This past Sunday was a gorgeous day that made us want to be out of the house, which is not normal for us. Sundays are usually our lazy days, but with our time dwindling in Taipei and the wonderful warm weather, we had to take the opportunity to see more of the city. Chad had the idea to go to Chiang Kai-Shek Memorial Hall here in Taipei and walk around.
Just to start with a little background information… Chiang Kai-Shek (CKS) was the President in China until the communist party started a gruesome civil war with him. He retreated to Taiwan when China was no longer safe for him and ruled for over 30 years under martial law. That is just my badly summarized version of his life, if you want the full story, check it out here.
When CKS died in 1975 The Taiwanese government began planning a memorial hall for him. They started building the Chiang Kai-Shek Memorial on what would have been his 90th birthday in 1976. It was completed in 1980 on the anniversary of his death.
Chad, Zoë, and I arrived at the CKS Memorial Plaza, now called “Liberty Square” that houses the memorial early in the afternoon. It was an easy metro ride straight into the park (CKS Memorial hall stop on the green line). We walked through the beautiful gardens lackadaisical, taking in all the scenery while letting Z run around and tell us about all the new things she saw along the way.
We came up to the actual entrance to the Liberty Square, an enormous white gateway topped with a purple roof that looks like an open wall of a pagoda. There were many people milling about, most were taking pictures, but there were also a bunch of teenagers practicing their hip hop dancing. I really wish I had a video of the teens, they were decidedly serious about their dance moves. I would have watched them longer, but there was no stopping Zoë for even a moment. She wanted to go, go, go!
We continued walking towards the CKS memorial hall, which took us between the National Concert Hall and the National Theater. These matched buildings were impressive to say the least. I will let the picture of them do the talking as I would hate to bore you with flowery adjectives that I found on thesaurus.com.
As we were walking past the palatial and stately (okay, so I used the thesaurus a little) twins, we noticed a walkway beneath them. We decided to explore and found that there are restaurants, shops, and a coffee shop. We grabbed a coffee to give ourselves the much-needed energy to keep up with our excited, and extremely active toddler.
We resumed our trek down the plaza toward the massive white and purple octagonal building that houses the statue of Chiang Kai-Shek. We walked up the sets of stairs quickly, well Z hopped “liked Tigger” up them, and looked upon the likeness of the controversial and loved former President . The gigantic statue of Chiang Kai-Shek reminded me of the Lincoln Memorial, I think it was the fact that they are both sitting and have similar positioning. We happily realized that we had arrived just in time to watch the changing of the guards. We took some pictures of what turned out to be an exceedingly long performance and ducked out before the show was over. It was interesting, but not enough to hold our attention that long.
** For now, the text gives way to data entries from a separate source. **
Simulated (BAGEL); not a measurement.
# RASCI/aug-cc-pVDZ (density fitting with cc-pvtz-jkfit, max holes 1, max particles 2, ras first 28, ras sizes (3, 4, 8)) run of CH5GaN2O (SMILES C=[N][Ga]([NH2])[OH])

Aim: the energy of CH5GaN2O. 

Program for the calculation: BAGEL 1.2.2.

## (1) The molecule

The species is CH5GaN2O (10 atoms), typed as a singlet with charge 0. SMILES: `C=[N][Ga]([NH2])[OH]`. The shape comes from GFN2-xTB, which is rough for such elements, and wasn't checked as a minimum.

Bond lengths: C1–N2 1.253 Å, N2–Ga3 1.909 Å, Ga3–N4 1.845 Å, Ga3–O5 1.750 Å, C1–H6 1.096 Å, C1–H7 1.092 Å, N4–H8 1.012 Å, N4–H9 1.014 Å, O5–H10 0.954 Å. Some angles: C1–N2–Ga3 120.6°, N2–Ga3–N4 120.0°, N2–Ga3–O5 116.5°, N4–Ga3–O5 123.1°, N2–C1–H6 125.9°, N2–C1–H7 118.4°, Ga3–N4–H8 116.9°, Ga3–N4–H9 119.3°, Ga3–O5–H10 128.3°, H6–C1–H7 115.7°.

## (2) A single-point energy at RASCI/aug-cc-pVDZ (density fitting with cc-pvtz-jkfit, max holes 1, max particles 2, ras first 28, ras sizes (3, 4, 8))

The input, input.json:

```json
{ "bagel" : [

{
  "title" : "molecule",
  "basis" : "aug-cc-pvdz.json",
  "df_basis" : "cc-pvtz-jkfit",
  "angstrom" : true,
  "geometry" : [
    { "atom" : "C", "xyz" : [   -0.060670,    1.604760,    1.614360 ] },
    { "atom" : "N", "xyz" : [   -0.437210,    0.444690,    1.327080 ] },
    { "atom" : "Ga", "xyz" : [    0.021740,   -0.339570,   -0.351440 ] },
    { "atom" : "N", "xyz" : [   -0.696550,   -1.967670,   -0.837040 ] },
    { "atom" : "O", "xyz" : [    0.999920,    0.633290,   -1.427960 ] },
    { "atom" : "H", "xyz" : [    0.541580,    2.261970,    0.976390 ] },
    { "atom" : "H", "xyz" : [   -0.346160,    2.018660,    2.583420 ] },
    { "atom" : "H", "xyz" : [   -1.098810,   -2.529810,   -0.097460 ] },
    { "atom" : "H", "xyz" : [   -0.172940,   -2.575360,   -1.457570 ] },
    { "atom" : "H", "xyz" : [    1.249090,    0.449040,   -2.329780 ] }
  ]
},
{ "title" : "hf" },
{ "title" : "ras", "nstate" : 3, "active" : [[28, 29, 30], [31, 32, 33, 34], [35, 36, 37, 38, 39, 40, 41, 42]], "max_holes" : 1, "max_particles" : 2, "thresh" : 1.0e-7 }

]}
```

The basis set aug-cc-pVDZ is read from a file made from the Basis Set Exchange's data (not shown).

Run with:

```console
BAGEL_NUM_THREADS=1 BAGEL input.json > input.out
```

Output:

We walked down the stairs on the left of the memorial hall and realized that this building also had a secret entrance below it. Okay, so it wasn’t really a secret, but in all the times I had been to the site in the past (quite a few actually when we lived here before) I had never noticed it. Inside were some souvenir shops, a post office, a museum, and a few food and snack places. We walked though and exited out the other side, deciding to make our way back to the metro station to head home.
Along the way we came to a pond that was full of Koi fish. Lucky for us there were statures that looked like Koi as tall as me selling fish food for just 10 NT. Z fed the fish a few times while I sat and took in the surroundings. There was a quaint white bridge over the pond and the foliage surrounding it made it feel like you were in some sort of Chinese impressionist painting.
The plaza was one of the most magnificent and enjoyable memorials I have been to in Taipei or anywhere. The natural and man-made aspects of the area fit together perfectly and make it so that no matter where you look it is pleasing to the eye. So take a day, or an hour, pack a picnic, or grab a meal in one of the restaurants located in the grandiose buildings, no matter what you do here, it will be a lovely experience.